Saturday, September 11, 2010

Honduras: La Mosquitia Day 4

Sunday, July 11, 2010

Today was not nearly as tragic as the twilight downpour might've implied. The river rose drastically and took lots of branches and grass with it, but since we were traveling downstream, it didn't affect us much. Light rains in the early morning thankfully switched to clearer skies, which created an amazing landscape as we passed through swampy canals out to Laguna de Ibans. Of course, all of our cameras were stowed away in dry sacks (picture to the right is from the way to Las Marías, but you get the idea). Spindly roots in the mangrove channels reflected off the river like a mesmerizing pattern of zigzags. Glassy waters on the lagoon perfectly mirrored the distant mountain range and the puffy white clouds above. For the first time in a while, we were dry, warm and able to look out from under the tarp to see the impressive biosphere before us.

When we returned to Raista around 2 p.m., I was desperately eager to hang my soppy clothes out to dry, to shower and to eat something other than tortillas and oily, orange-y tuna. Team Hippie instead carried on to the neighboring Miskito village of Belén to catch the World Cup finals. I don't particularly care for televised sports, but I had been following the "Mundial" as closely as I could throughout my Honduras trip, and even earlier on before I left Mexico. It gave me some semblance of normalcy, plus it was a good excuse for forced bonding with the strangers around me (like the beer-guzzling Germans in Guanaja at 8 a.m., for example). So, after getting back to the ecolodge, I was sufficiently envious of my traveling counterparts for watching Spain claim victory over the Netherlands. That, and I had literally nothing to do except sleep in a hammock, sleep in my bed and foster a lingering cold.
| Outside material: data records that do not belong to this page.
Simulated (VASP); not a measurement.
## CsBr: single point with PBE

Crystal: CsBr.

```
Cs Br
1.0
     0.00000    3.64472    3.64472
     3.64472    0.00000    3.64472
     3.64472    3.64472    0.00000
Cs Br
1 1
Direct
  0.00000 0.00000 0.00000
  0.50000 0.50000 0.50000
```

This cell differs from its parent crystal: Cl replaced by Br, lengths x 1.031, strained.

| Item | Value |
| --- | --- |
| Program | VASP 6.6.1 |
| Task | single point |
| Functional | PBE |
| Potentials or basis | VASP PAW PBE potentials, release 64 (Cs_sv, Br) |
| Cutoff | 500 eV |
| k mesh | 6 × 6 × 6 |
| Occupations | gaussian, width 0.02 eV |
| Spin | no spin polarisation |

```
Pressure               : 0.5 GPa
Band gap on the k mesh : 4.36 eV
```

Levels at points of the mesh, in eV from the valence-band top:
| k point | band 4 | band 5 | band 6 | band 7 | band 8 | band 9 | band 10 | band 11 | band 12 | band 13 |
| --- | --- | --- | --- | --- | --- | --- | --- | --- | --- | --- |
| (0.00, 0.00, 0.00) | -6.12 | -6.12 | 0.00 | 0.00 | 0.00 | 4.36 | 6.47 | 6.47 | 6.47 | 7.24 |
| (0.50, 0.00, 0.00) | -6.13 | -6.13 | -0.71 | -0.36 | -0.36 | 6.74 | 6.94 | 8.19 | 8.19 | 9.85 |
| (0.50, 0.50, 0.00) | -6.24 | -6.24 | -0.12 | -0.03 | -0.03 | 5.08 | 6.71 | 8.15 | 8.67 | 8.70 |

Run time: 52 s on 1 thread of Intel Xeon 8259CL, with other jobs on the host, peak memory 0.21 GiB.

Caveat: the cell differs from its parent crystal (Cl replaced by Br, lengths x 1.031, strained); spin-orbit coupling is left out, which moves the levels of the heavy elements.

For reasons unknown to me, I skipped out on dinner and instead slammed the remaining crumbs in my sorry bag of shelf-stable granola. Later I watched the lobster-diver-studying anthropologist and Carlos, an NGO worker with Rainforest Alliance, eat some green chicken soup. Carlos was very interesting to listen to, especially when he talked about Tío Mike, or Honduras' version of Mexico's billionaire businessman Carlos Slim, about an alliance of 11 Arab families who essentially run politics in the country (according to Carlos), and about the presidential coup in 2009. Who knew?

My three compatriots headed from Belén to Batalla, the Garífuna town where the pickup trucks dropped us off, as to avoid waking up at 2:30 a.m. to catch a water taxi to the truck depot (which, by the way, is a great time to wake up).